American Republicanism, Part IV: The Republic between a Rock and a Hard Place, 1801-1815 (History Lesson Plans, 11)

john-quincy-adams-picture[This is the final post in the series on the early history of American “republicanism.”  (For earlier posts see here, here, and here.)]

* * * * *

During the tumultuous presidential election campaign of 1800, fearful Federalists predicted that victory for the Republican candidate, Thomas Jefferson, would destroy the constructive gains of twelve years of Federalist rule: power would be returned to the states; commerce  suffer; the judicial power lessened; Alexander Hamilton’s financial system dismantled; the army and the navy ruined in the guise of economy in government; and Jefferson’s pro-French attitude might mean war with Great Britain, the nation’s leading trading partner. In his first inaugural address, Jefferson tried to calm these Federalist fears while at the same time attempting to put the genie of party politics back into the republican bottle of the “common good”: “We are all Republicans—we are all Federalists,” the new President asserted.

Jefferson (History.com)

Jefferson (History.com)

Jefferson’s conciliatory address probably won few converts; most Federalists continued to regard the new President with suspicion.  Moreover, it is doubtful whether many of Jefferson’s ardent Republican followers, exhilarated by their triumph in the bruising campaign, took his words very seriously.  Once Jefferson turned to the task of governing, it became clear that his vision of a simple, agrarian American republic had little room in it for the elements of Alexander Hamilton’s grand economic design.

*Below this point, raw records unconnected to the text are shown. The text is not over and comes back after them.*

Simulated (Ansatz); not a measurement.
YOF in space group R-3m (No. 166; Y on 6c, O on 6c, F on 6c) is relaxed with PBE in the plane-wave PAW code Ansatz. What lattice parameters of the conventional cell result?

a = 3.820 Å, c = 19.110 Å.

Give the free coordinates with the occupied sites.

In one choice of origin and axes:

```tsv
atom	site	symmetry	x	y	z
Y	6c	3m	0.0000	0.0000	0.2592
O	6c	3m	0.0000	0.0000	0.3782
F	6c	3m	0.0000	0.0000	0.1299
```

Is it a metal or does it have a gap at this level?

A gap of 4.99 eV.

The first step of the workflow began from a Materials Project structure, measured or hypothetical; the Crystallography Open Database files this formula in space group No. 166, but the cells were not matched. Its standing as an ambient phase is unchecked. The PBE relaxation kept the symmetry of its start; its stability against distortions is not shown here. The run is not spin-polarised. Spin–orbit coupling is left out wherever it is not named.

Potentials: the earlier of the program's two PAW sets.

So what, in the new President’s opinion, was the “common good” for the young nation? First of all, the Alien and Sedition Acts were allowed to lapse. Jefferson also told his Treasury Secretary, Albert Gallatin, to work toward liquidating the public debt that had been at the heart of Hamilton’s financial scheme. The internal taxes so beloved by the Federalists, like the excise tax on whiskey, were either abolished or reduced; the new Republican-controlled government would rely on tariffs for its primary source of income. Frugality and economy in government became watchwords of the new regime:  despite the unwillingness of France and Britain to accept American claims to neutrality in their contest to control Europe, Jefferson’s administration also reduced the army and navy to a skeletal size.

A number of lower-ranking Federalist office-holders were removed and replaced by good Republicans, which of course delighted Jefferson’s supporters and infuriated the Federalists. To the surprise of some Republicans, the new President did not immediately set out to destroy the Bank of the United States. The Bank continued to prove so useful, even to a Republican administration, that, when its charter came up for renewal in 1811, during the first administration of Jefferson’s successor, James Madison, a move to prolong its life came very close to winning the support of the Republican-controlled Congress. (This refusal to renew the charter of the Bank of the United States would return to haunt Republicans—and the nation—during the War of 1812.)

TJ and La Purchase

Surely the new President’s most sincere effort to enact a measure for the “common good” of the agrarian republic he envisioned came in 1803, when he asked Congress to authorize the purchase from Napoleon of Louisiana, despite the silence of the United States Constitution on the question of acquiring foreign territory. For the bargain basement price of $12,000,000, Jefferson’s administration doubled the size of the country, providing what must have seemed to the President at the time an inexhaustible supply of land for his beloved “yeoman farmers,” while, not coincidentally one suspects, offering those agrarian republicans a strong incentive to continue supporting the party of Jefferson.

Unfortunately for this grand Jeffersonian domestic vision, although Britain and France had shared an uneasy peace between 1801 and 1803, they renewed their hostilities for supremacy in Europe. Once again, the world’s leading neutral trader found itself in a dilemma:  both great powers were willing to trade with the United States, but neither wanted the United States to trade with the other.

Britain, which controlled the sea, issued a series of “orders in council” permitting the Royal Navy to seize American ships destined for France or those parts of the Continent under French control. The British further enraged American opinion with another practice, the “impressment” of the nation’s seamen. British captains stopped American vessels and took onto their own ships American crewmen they believed to be British subjects. The attitude and actions of France were little better. Napoleon, whose armies dominated Europe, issued several decrees authorizing the seizure of American ships reaching areas he controlled if they had called at British ports on the way.

A crisis arose in 1807, when a British warship, the Leopard, disabled an American naval vessel, the Chesapeake, and impressed several of its crew members within sight of the American coast. President Jefferson attempted to resolve the dispute by employing economic coercion rather than military force, just as the American colonies had done in the years before 1775 when confronted with British tax measures. Boycotts had worked then, Jefferson reasoned, so why not now? Besides, the President did not believe war with Britain was inevitable, and his policy of strict economy in government had rendered both the army and the navy inadequate for fighting a war with either of the world’s most powerful nations, let alone with both of them.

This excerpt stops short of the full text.